How low can Tesla go?
We can be fairly confident in saying that Tesla’s share price woes can be attributed to two things: Musk’s questionable involvement in Donald Trump’s administration and increasing competition in the electric vehicle space.
This has now started filtering down to the numbers. Sales in Europe and the UK fell by 45% in January with less than 10,000 vehicles being registered. This doesn’t exactly bode well for Tesla’s next earnings update (probably in April).
Quite where the shares find support is impossible to know. But signs that Musk is re-focusing on his business interests over his political aspirations and taking the fight to rivals such as Chinese firm BYD would probably help. As a rule, investors tend to have short memories so long as things get back on track. The risk here is that Musk has done so much damage to his own brand that a swift recovery is off the cards.
Fortunately, there is another option for growth-focused investors like me.
Brilliant timing or lucky break?
Up until recently, Tesla was one of the largest constituents in the FTSE 100-listed Scottish Mortgage Investment Trust (LSE: SMT). This made perfect sense. After all, the trust is devoted to finding and holding the most ‘disruptive’ firms in the world. And regardless of how one feels about Musk, it would be hard to argue that his electric car firm shouldn’t make the cut.

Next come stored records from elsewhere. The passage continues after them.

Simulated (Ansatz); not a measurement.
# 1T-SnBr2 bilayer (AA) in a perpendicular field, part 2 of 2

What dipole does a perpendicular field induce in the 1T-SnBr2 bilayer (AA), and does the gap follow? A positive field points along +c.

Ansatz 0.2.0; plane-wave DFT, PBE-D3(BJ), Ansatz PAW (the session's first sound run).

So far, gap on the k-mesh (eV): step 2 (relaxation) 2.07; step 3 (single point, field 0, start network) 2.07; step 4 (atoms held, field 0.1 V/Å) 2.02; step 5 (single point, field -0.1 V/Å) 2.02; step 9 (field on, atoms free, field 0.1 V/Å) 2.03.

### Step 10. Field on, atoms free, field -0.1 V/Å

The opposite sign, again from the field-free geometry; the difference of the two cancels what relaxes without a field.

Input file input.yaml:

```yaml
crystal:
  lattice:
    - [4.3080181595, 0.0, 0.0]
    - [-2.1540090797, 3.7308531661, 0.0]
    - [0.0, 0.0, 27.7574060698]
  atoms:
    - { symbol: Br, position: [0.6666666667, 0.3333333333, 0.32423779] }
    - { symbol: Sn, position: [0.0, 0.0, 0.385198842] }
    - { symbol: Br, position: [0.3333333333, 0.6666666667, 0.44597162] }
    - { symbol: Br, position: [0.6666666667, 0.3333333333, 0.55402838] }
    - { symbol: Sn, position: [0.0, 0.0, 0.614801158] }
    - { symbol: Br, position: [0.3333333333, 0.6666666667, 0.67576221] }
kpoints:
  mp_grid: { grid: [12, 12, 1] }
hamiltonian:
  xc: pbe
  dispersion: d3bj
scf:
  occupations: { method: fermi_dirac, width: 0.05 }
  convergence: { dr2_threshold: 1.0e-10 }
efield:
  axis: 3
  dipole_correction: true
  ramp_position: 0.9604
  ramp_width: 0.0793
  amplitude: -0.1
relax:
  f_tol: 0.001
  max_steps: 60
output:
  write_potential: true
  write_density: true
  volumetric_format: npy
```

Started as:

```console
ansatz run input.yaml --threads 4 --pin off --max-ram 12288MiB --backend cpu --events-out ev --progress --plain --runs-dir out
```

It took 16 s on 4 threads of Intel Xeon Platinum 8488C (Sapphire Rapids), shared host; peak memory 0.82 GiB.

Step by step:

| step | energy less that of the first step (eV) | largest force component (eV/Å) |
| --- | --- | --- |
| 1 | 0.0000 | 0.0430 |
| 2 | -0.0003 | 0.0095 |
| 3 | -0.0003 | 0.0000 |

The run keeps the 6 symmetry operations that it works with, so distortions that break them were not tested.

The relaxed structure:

Fast forward to the trust’s latest factsheet (dated 31 January), however, and Tesla no longer features in the top 10 biggest holdings. Interestingly, another, more traditional car manufacturer – Ferrari – does.
Now, whether managers Tom Slater and Lawrence Burns saw the writing on the wall or their decision to sell down their position in Tesla just happened to be seriously well-timed is open to debate. All we know is that the trust’s share price is up 8% in 2025, outperforming the FTSE 100. Tesla stock is down over 25%.
Of course, a general market sell-off could still be bad news for Scottish Mortgage holders like me. A diversified portfolio can only cushion the blow by so much. The last few years have shown just how far even a fund like this can fall if sentiment towards glitzy growth stocks changes.
Moreover, its largest position remains Musk’s (non-listed) SpaceX. So, a sustained revolt against all-things-Elon wouldn’t be ideal.
I’m thinking of buying more
All that said, I’m a long-term investor looking to grow my wealth over decades. Goodness knows how many presidents will pass through the White House over that time. What I am more confident about is that the desire/need for innovation in the world will continue. This is regardless of the companies and leaders that drive it.
This is why I’m considering adding to my position in Scottish Mortgage.
Tesla stock? I’ll leave that to those with stronger stomachs.